Chapter 6, Problem 6.1P

To determine

The ratio of outer radius $b$ to inner radius $a$ in terms of the ratio of plate separation $d$ to plate width $w.$

Answer to Problem 6.1P

The ratio of outer radius $b$ to inner radius $a$ in terms of the ratio of plate separation $d$ to plate width $w$ is $\frac{b}{a}=\exp \left(2\pi \frac{d}{w}\right)$.

Explanation of Solution

Calculation:

The ratio of outer radius $b$ to inner radius $a$ in terms of the ratio of plate separation $d$ to plate width $w$ is expressed in such a way that there are two structures, and they store the same energy at a given applied voltage.

If they store the same energy at a given applied voltage, then the capacitances of both structures are the same. So, the length of both structure are same and they contain the same dielectric, it means the relative permittivity of both structure are the same.

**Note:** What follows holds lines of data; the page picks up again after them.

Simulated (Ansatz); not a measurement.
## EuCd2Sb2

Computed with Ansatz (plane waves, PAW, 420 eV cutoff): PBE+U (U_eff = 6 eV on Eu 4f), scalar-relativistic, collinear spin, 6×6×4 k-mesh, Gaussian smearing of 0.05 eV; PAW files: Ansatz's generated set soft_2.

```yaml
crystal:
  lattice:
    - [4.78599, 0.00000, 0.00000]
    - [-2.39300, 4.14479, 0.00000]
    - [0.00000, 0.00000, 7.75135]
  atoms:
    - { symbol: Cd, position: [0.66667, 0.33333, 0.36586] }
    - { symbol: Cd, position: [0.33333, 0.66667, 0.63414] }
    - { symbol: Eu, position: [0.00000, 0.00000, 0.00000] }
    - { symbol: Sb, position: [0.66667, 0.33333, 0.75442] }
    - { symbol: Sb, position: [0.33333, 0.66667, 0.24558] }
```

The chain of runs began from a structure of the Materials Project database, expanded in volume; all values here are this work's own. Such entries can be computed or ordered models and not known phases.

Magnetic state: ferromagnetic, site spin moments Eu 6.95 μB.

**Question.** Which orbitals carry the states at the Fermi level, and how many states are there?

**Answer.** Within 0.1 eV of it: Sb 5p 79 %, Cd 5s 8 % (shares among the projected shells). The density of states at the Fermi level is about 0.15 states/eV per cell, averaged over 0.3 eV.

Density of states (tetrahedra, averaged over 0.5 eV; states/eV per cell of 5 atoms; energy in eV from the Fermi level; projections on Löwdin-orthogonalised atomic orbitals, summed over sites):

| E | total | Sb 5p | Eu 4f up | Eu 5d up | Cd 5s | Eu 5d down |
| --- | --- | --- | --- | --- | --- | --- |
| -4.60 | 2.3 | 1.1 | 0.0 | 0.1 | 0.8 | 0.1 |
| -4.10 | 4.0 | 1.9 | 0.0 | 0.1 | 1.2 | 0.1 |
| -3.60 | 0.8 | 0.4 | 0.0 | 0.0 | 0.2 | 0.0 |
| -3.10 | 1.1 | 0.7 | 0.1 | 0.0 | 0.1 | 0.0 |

The capacitance of first structure is written as,

$C=\frac{2\pi \epsilon }{\ln \left(\frac{b}{a}\right)}$    ...... (1)

Here,

$\epsilon$ is the permittivity.

The capacitance of second structure is written as,

$C=\frac{\epsilon w}{d}$    ...... (2)

The capacitances of both structures are same, so equation (1) is equal to equation (2), therefore, expression is written as,

$\frac{2\pi \epsilon }{\ln \left(\frac{b}{a}\right)}=\frac{\epsilon w}{d}$    ...... (3)

The simplified form of equation (3) is written as,

$\frac{b}{a}=\exp \left(2\pi \frac{d}{w}\right)$

Conclusion:

Therefore, the ratio of outer radius $b$ to inner radius $a$ in terms of the ratio of plate separation $d$ to plate width $w$ is $\frac{b}{a}=\exp \left(2\pi \frac{d}{w}\right)$.